Her own involvement in music began with serious piano study, with an eye toward a possible professional career. Margulis was a dedicated piano student as a teenager, spending hours each day doing what serious musicians do: practicing.

After graduating from high school in St. Louis, she entered the prestigious Peabody Institute in Baltimore, ready to focus four years on honing her artistry and technique. But something nagged at her.

Margulis sensed there was something more to the study of music than practicing. Since high school, she had been curious about cognitive science, which focuses on how the mind manipulates knowledge and how mental processes are realized in the brain. As she tried to concentrate on perfecting her piano technique, the questions only intensified.

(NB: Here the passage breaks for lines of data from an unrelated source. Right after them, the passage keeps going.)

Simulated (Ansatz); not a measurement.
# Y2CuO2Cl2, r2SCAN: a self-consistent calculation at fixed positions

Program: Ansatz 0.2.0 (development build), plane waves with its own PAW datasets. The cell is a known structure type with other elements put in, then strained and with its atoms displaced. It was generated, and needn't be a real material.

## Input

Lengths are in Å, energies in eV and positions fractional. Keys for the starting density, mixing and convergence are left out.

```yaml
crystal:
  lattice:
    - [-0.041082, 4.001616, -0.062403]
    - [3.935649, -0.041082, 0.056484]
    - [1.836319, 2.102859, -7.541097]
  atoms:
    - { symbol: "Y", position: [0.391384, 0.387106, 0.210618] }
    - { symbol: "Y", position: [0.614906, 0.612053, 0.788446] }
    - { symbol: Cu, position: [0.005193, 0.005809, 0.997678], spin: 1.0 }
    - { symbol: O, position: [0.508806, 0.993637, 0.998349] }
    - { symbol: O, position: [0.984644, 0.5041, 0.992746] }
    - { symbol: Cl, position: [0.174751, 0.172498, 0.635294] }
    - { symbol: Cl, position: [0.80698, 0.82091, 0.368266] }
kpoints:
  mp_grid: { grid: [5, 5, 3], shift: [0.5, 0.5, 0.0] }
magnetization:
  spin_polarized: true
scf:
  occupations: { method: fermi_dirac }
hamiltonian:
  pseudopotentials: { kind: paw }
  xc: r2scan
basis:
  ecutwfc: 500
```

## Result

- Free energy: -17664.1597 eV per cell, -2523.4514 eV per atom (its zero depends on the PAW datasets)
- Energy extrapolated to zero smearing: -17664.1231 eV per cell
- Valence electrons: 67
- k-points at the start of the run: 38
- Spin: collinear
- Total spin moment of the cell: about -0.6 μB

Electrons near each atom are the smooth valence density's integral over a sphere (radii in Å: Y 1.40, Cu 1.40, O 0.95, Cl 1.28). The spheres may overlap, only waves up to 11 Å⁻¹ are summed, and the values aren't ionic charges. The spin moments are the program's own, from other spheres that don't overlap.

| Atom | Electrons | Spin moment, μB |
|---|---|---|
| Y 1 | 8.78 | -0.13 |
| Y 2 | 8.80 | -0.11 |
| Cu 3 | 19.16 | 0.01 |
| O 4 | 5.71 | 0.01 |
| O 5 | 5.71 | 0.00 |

“I had decided at the end of high school that I was going to go to a conservatory and give myself four years to focus on playing, and not be distracted,” says Margulis. “I tried. But it didn’t take me long to get a little restless on some topics. Why does music sound better if you hold it longer? Why do we return again and again to certain songs or phrases? Things like that. I started looking through the [Johns] Hopkins catalogue, and I found a course — Minds, Brains, and Computers. I wanted to enroll. My piano teacher said no, but I did it anyway.”

That rebellious move made it clear to Margulis that she needed to branch out. “I saw that you could take all these kinds of approaches and transfer them from questions about language, shift over, and ask them about music in a very similar way,” she says. “I learned something that you couldn’t at a conservatory.”

A collaborative concert with Trenton Music Makers and the Trenton Children’s Chorus performing “Lift Every Voice” on MLK Day 2023 at Trinity Church in Princeton. (Photo courtesy of Capital Harmony Works)

Involving children in music from an early age is the goal of Capital Harmony Works, the Trenton-based nonprofit encompassing the Trenton Children’s Chorus, Trenton Music Makers, and Music for the Very Young.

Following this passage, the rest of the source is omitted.